Uncertainty in Language Models: Assessment through Rank-Calibration
- URL: http://arxiv.org/abs/2404.03163v1
- Date: Thu, 4 Apr 2024 02:31:05 GMT
- Title: Uncertainty in Language Models: Assessment through Rank-Calibration
- Authors: Xinmeng Huang, Shuo Li, Mengxin Yu, Matteo Sesia, Hamed Hassani, Insup Lee, Osbert Bastani, Edgar Dobriban,
- Abstract summary: Language Models (LMs) have shown promising performance in natural language generation.
It is crucial to correctly quantify their uncertainty in responding to given inputs.
We develop a novel and practical framework, termed $Rank$-$Calibration$, to assess uncertainty and confidence measures for LMs.

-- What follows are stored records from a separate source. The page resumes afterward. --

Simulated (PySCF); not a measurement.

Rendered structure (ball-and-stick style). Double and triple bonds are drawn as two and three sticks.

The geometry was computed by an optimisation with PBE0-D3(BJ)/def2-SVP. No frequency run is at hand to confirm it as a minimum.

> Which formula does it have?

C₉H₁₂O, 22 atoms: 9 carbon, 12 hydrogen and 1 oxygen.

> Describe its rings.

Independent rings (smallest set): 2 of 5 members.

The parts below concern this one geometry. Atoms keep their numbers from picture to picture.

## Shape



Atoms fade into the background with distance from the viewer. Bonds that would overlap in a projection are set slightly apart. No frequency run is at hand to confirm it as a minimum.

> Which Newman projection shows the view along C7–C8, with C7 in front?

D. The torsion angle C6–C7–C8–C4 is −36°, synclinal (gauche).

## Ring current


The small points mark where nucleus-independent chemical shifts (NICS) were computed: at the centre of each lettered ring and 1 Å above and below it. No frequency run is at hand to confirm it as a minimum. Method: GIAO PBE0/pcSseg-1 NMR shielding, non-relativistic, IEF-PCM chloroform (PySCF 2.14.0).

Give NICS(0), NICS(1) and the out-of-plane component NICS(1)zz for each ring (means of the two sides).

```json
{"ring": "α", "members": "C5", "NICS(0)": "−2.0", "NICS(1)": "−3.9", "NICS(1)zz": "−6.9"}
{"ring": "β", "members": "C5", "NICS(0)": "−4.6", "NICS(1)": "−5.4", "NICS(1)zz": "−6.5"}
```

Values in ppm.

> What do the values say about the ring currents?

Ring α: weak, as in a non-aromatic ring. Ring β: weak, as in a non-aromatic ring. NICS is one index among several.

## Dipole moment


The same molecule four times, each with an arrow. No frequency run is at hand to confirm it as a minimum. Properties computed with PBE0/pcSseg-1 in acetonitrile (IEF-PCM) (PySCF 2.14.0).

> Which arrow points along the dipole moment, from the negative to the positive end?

- Score: 65.10149293133846
- License: http://arxiv.org/licenses/nonexclusive-distrib/1.0/
- Abstract: Language Models (LMs) have shown promising performance in natural language generation. However, as LMs often generate incorrect or hallucinated responses, it is crucial to correctly quantify their uncertainty in responding to given inputs. In addition to verbalized confidence elicited via prompting, many uncertainty measures ($e.g.$, semantic entropy and affinity-graph-based measures) have been proposed. However, these measures can differ greatly, and it is unclear how to compare them, partly because they take values over different ranges ($e.g.$, $[0,\infty)$ or $[0,1]$). In this work, we address this issue by developing a novel and practical framework, termed $Rank$-$Calibration$, to assess uncertainty and confidence measures for LMs. Our key tenet is that higher uncertainty (or lower confidence) should imply lower generation quality, on average. Rank-calibration quantifies deviations from this ideal relationship in a principled manner, without requiring ad hoc binary thresholding of the correctness score ($e.g.$, ROUGE or METEOR). The broad applicability and the granular interpretability of our methods are demonstrated empirically.